Know Your Tobacco Cuts
Pipe tobacco offers a multitude of flavor opportunities, and the way that tobacco is cut contributes to the variety of experiences. Just as we consider the flavor properties of component tobaccos, and adjust moisture levels to our liking, we have a choice in the way our blends are cut. What's most interesting is that the way a tobacco is cut can affect not only the way it burns, but the way it tastes and ages.
Various foods work the same way. Potatoes, for example. Rubbed in olive oil and sea salt and baked at 450 degrees whole, they will taste different from those sliced thin and baked the same way. Similar individual characteristics are available to us in the form of pipe tobacco cuts as well.
Ribbon Tobacco
The most common form for our smoking mixtures is ribbon cut. Ribbons burn well and consistently, are easy to load into a pipe, and blend nicely so that individual components don't dominate any particular draw on the pipe.
They're also a convenient cut for manufacturers. "It's much more labor-intensive to make a plug than it is a ribbon cut," says Jeremy Reeves, head blender for Cornell & Diehl Tobacco. "It's more labor-intensive still to make a flake; a little easier to do something like a ready rubbed. But really, the easiest thing to do is ribbon cut." For ribbons, the manufacturer cuts all of the component tobaccos separately and then blends them. "We have the cut components, Red Virginia, Bright Virginia, White Burley, Dark Burley, etc."
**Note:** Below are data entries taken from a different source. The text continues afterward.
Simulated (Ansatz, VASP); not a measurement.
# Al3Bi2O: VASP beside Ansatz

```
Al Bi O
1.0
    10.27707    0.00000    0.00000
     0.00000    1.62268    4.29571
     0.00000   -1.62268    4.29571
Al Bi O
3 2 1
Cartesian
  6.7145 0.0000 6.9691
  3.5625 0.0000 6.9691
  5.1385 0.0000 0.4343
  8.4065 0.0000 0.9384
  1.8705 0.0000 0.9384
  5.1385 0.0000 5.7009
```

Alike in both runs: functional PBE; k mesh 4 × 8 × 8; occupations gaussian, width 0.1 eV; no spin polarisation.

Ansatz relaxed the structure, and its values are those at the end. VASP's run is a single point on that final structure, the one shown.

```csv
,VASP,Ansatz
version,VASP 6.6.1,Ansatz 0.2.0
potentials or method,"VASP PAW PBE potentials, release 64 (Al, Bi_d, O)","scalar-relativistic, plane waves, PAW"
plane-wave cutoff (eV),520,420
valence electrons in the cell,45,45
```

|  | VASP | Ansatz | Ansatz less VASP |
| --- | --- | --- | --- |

Ribbon-cut tobaccos age more quickly than other cuts. "For up to a year, there is very noticeable change," says Jeremy. "But past the first year or so, in my experience, you're not going to see significant differences in that ribbon cut tobacco, not after about the first year or so, unless you're sitting on it for years and years. And years."
The types of tobacco in the blend are also important for aging potential. "If it's a Virginia or Virginia/Perique ribbon-cut blend, after about a year in the tin, you're going to see a real significant change from where the tobacco was at the time that it was packaged, and you're going to see much, much less change over the subsequent years." Tobaccos with lots of Cavendish, in contrast, will not age as well. Those with more Latakia than Virginia will age but not as dramatically as Virginia variants.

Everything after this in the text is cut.